We previously wrote about how to successfully implement credit management software. In this post, we mentioned requirements and the elaboration during the implementation. We want to focus on specifying requirements. Why it’s important and how to do it.
Specifications vs requirements
When you purchase software or add new functionalities, you have requirements that it must meet. For example, supporting an approval process. Part of the purchasing process is therefore that suppliers answer which requirements they can meet. That way you can explore whether a product is a suitable solution.
A requirement describes high level what you want to do. In our example, you want the software to support a process for approving “something”. This is sufficient for the first stage. For the implementation you need additional information and that is where specifications come into play. Specifications zoom in on the details. What needs to be approved, what data is required, what is the authorization matrix, and so on.
Specifications describe in detail what you expect a functionality — requirement — does within the software. This distinction is often underestimated. While there are few people who know what and how to develop something based on just the words “approval process”. That is why you need specifications.
The level of detail
Specifications are the starting point for developing and configuring software. The way of specifying depends on how you implement software.
You can describe each part in detail upfront — the waterfall method —, but we prefer not to use that method. After all, you are going to a new situation, where you come to new insights along the way. When you record every detail in advance, you can’t act on those new insights.
At CE-iT we don’t use a strict methodology, but we use what works for us and our customers. You can call our approach Agile. We specify requirements to a level that is sufficient for the developer. What we don’t do is describe each item in detail upfront. So, we don’t describe the size of a button and its position. That is part of the actual the implementation.
The advantage of the Agile approach is that there is still room for progressive insight. With the Waterfall method, you — in theory — know exactly what you will get in advance, but there is no room for processing new insights. Applying the latter can take your product from sufficient to good or even great.
Specifications describe how software should work. We list the main’ advantages of specifying.
Writing asks for clear thinking
You can’t work with people without communicating. Specifying is also a form of communication because you explain your requirements. It forces you to think about what you actually want. What do you need? What outcome do you expect from a process?
But thinking alone is not enough. You should also write down the specifications.. Provide diagrams or other forms that clarify it if necessary. Where specifying forces you to think, writing forces you to formulate clearly. And clear formulation reduces the chance of different interpretations.
One more note on this item. Images can provide context, but text is leading. You therefore describe what is happening in the image. This is to ensure that the focus is on the specification and not the design. Because the design is not part of this phase.
The developer knows what is expected
With clear specifications, the developer knows what the expected end product should be able to do. This means that developers focus on the development instead of interpretation. And that’s what you want because otherwise, chances are you won’t get what you want.
Testing is easier
What goes for development also goes for testing. It becomes easier because the tester(s) know what to test based on the specifications.
Testing without specifications can lead to faulty tests and rejections based on expectations. These might be insufficiently communicated expectations or changed views. You filter that by testing against specified requirements. It better reflects the quality of the work delivered.

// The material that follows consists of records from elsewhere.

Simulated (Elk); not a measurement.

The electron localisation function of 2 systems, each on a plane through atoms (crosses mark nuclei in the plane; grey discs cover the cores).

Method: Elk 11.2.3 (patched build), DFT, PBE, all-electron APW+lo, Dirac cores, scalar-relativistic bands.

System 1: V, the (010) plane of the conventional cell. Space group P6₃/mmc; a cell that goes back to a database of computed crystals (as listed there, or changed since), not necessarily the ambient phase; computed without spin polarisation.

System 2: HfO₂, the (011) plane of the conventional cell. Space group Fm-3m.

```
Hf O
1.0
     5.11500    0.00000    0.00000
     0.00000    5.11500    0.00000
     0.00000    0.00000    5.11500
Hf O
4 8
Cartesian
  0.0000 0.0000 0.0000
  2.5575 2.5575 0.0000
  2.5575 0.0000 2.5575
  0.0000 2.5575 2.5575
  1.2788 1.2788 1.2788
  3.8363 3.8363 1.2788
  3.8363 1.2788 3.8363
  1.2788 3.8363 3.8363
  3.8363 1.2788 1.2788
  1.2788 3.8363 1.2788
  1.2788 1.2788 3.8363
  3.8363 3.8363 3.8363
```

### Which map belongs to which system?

Specifications also define the scope. It helps to meet deadlines, because it filters out new requirements and ideas. You can add those items to the next iteration. This prevents delays in the project.
It saves money and produces better products
We conclude that specifications provide clarity. The lack of specifications is building without knowing what you are building. As a result the product probably won’t meet expectations.
Specified requirements lead to better products, in less time and at lower costs.
How to specify
The way you write specifications depends on your situation. Are you implementing new software or is it a change? For the latter, you start with the describing the current situation and then the changes. It should tell you what changes and how it affects existing functionalities.
Break processes into pieces
Each requirement consists of one or more parts and specifying starts with identifying the different parts. Breaking up a process creates mini-processes, which people — who are unfamiliar with the process — understand faster. And when you understand something, you design, develop and test better.
You go through each step chronologically, which reduces the chance that you forget something. You may sometimes have to go back to an earlier step, but that is okay.
Depending on the process, it may be useful to outline the steps. It helps when people see the bigger picture.
Work with scenarios
In addition to writing out processes, we also work with scenarios for providing context. In theory, a process is based on a standard, but in practice you see variations.
Take, for example, a repayment plan on a loan. The agreement with a customer is that it pays € 100 each month and that this must be received on the first day of the month. This is straightforward, but in everyday situations you see that it is less simple. That is why customers often work with additional rules. For example, the following scenarios in which a payment is marked as fulfilled:
- The total amount is received on the first day of the month.
- The amount was received on the first day of the month with a maximum margin of € 3.
- The total amount is received no later than three working days after the first day of the month.
- The amount is received with a maximum margin of € 3 and no later than three working days after the first day of the month.
Scenarios are a real-world explanation of a process. It puts the rules in context for better understanding.
In most cases, more than one person uses a product, and this leads to different use cases. For a complete overview, you therefore have to collaborate with the various stakeholders. It also prevents a tunnel vision of one person.
We frequently use workshops and interviews for specifying. An advantage of a workshop is the opportunity for discussion. Interviews are more personal, so people sometimes speak more freely.
Reviews should not be skipped in the specification process. It is the check if it is complete and correct, but it also offers room for new insights. People can forget something during a workshop or come to an idea when they read it as a whole.
An additional advantage of specifying is that you gain insight into which parts of a requirement are required and which are optional. This enables you to prioritise, with which you can control both costs and planning. Something that is practically impossible with only a requirement.
Specifying requirements has several pitfalls, two of which we will highlight:
- Not every detail, such as people’s names, is important. It is important that you define all steps of a process, including its preconditions.
- Specifying is not the same as designing. Visual characteristics such as the use of color and the position of buttons are not relevant in this phase. There are standards for this and, moreover, it can be easily adjusted.
If you want control over your future product, you cannot bypass specifying. It is a means with which you manage the result and expectations. At the same time, it helps manage costs.